The Industry That Built Modern Bangladesh
Bangladesh's ready-made garment (RMG) sector is the backbone of the national economy, accounting for the vast majority of the country's export earnings and employing millions of workers — a significant proportion of them women. From a modest start in the late 1970s, Bangladesh grew to become the world's second-largest garment exporter, behind only China. But 2025 finds the sector at a crossroads.
Key Pressures Facing the Sector
Rising Labour Costs & Wage Demands
Following prolonged industrial action and public pressure, Bangladesh revised the minimum wage for garment workers in late 2023. While welcomed by labour advocates, the increase has raised cost concerns for factory owners competing with lower-cost markets like Myanmar, Cambodia, and Ethiopia. The adjustment has prompted factories to accelerate automation investment — a double-edged sword for employment.

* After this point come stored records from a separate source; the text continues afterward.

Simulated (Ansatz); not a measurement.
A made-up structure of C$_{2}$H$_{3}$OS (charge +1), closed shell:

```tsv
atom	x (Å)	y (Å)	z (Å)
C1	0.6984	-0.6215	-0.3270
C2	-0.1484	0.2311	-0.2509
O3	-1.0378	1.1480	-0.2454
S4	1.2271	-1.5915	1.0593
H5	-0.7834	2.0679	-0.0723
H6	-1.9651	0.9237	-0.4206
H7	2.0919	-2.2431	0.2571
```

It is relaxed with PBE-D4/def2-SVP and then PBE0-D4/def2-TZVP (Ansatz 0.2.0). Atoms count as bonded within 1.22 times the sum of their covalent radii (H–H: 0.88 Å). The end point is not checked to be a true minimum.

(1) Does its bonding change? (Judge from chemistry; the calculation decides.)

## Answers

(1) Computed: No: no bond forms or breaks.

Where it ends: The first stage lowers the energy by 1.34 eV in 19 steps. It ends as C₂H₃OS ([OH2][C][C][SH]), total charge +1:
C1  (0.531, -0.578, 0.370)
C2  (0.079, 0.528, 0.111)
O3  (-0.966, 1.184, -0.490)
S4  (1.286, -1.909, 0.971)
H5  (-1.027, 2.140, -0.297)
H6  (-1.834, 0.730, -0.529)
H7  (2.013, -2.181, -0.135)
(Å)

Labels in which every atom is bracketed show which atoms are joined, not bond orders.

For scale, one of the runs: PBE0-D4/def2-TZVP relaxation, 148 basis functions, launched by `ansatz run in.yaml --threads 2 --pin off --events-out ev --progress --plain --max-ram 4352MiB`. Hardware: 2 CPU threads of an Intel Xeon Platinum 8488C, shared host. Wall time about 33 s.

Sustainability & Compliance Requirements
Global fashion brands — under pressure from consumers and incoming EU regulations such as the Corporate Sustainability Due Diligence Directive (CSDDD) — are demanding greater environmental and social compliance from their supply chains. For Bangladesh, this means increased pressure to adopt cleaner production methods, reduce water and chemical usage, and certify labour practices. Bangladesh actually leads the world in the number of LEED-certified green garment factories, which is a genuine competitive advantage.
Competition from Other Markets
Countries benefiting from US and EU trade preferences — including some African nations under AGOA and Ethiopia's manufacturing zones — are positioning themselves as alternatives. Bangladesh must continuously justify its position through quality, reliability, and scale.
What's Changing on the Ground
Automation & Technology Adoption
Larger factories are investing in automated cutting machines, robotic sewing assistants, and digital inventory systems. While this improves productivity, it also raises questions about long-term employment, particularly for lower-skilled workers.
Product Diversification
Manufacturers are moving up the value chain — producing higher-margin items like outerwear, sportswear, and workwear rather than competing solely on basic T-shirts and jeans. This shift requires skilled workforce development and capital investment.
Worker Welfare Improvements
Post-Rana Plaza (2013), a seismic shift occurred in factory safety standards. Remediation work led by international accords has closed hundreds of non-compliant factories and significantly improved structural and fire safety. Worker welfare programmes including health centres, childcare facilities, and financial literacy training are more common in leading factories today.
The Political Context in 2025
Bangladesh's political landscape has seen significant upheaval following the events of 2024. The transition government has prioritised economic stability, and the RMG sector — as the primary foreign exchange earner — has been at the centre of policy discussions around labour reform, export incentives, and industrial financing.
Outlook
Despite the pressures, Bangladesh's RMG sector retains fundamental strengths: scale, established supply chains, a large trained workforce, and growing green factory credentials. The factories and policymakers that invest in compliance, technology, and worker welfare today are best positioned for the next decade. The road ahead is challenging but navigable.
- Compliance with international labour standards is no longer optional — it's a market entry requirement.
- Green certification is becoming a commercial differentiator, not just an ethical badge.
- Diversification into higher-value products is the most sustainable growth path.